Podcast Corner: Gay times on dancefloors from Cork to New York

Irish journalist Damian Kerlin hosts one of the latest podcasts to celebrate LGBTQ+ culture
Podcast Corner: Gay times on dancefloors from Cork to New York

Damian Kerlin hosts the Memories from the Dancefloor podcast

Hosted by Damian Kerlin, a Derry-born journalist and publicist, Memories from the Dancefloor (winner of Acast Amplifier, an incubator programme to discover, establish and promote new podcast ideas)  seeks to celebrate LGBTQ+ venues in the UK. Think the world-renowned Heaven and its founder Jeremey Norman, who we meet at the start of the first episode. 

“I came back from New York full of enthusiasm to open a club, because not only was it that I wanted London to have a gay centre where gay men could feel liberated and at home, but I also wanted an American bar experience,” he says.

Having the spaces and venues are key to any scene - one of the reasons why Kerlin wanted to make this series. "Growing up in Northern Ireland, there were not many LGBTQ+ venues. Derry only had one, which was on the fringes of town. You had to go looking for it. That was my experience of growing up gay - nobody seemed to mind as long as it was out of sight.” 

He adds: “We are more than who we are attracted to. Our culture, art, and existence are built on reliance on each other and our community. I wanted to celebrate that, and what better place to start than with our iconic queer spaces.”

 The first episode, which is only 21 minutes long, concludes with Amy Lame, who will be familiar to BBC Radio 6 listeners and is London’s night czar. She talks about a survey into venues shutting and why - it’s as similar a story in Ireland as it is in London: “The reason why these places and spaces were closing were because of threats from developments, rise in business rates, and rise in commercial rents that pushed us away.” 

Episode two of Memories from the Dancefloor will focus on Birmingham’s legendary Nightingales.

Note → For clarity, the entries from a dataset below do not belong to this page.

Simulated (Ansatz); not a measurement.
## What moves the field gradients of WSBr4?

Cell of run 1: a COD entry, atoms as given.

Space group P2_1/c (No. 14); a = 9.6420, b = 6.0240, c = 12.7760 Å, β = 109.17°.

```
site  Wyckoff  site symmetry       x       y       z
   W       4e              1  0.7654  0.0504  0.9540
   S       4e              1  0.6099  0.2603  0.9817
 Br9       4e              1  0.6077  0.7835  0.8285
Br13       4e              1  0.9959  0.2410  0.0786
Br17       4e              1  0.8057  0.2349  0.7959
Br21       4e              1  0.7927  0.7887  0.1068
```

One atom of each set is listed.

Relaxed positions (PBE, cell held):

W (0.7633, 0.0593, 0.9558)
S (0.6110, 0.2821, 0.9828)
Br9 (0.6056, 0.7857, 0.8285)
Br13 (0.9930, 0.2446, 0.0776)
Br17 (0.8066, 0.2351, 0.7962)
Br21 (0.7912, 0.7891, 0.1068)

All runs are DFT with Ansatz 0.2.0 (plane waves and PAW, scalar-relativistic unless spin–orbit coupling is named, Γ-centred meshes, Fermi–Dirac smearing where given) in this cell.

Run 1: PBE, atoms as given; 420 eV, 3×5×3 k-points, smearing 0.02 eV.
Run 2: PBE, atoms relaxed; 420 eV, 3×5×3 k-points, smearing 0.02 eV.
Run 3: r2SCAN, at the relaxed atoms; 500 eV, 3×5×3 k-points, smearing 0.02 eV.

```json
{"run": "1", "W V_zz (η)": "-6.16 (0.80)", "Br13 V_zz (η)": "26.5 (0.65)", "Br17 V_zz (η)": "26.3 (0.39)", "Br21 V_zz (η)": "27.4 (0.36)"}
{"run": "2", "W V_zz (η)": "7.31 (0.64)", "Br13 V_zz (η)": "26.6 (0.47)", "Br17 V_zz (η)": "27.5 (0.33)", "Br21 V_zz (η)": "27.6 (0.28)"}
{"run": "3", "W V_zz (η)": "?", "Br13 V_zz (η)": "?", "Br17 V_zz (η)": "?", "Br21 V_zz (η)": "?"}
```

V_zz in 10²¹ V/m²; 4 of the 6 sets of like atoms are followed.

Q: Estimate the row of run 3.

 If you want to go further afield - and back to the 1970s and 80s heyday - Night Fever is a podcast that talks to the leading figures in New York’s storied nightlife. You’ll hear wild, delirious stories across its two seasons to date.

Closer to home,  Invisible Threads was a fascinating eight-part series from Go Loud in 2021 in which older gay people told their stories, often about their repressed feelings of identity. For example, Sean Vail, who now lives in Skibbereen, Co Cork, was honourably discharged from the US army after revealing his sexuality.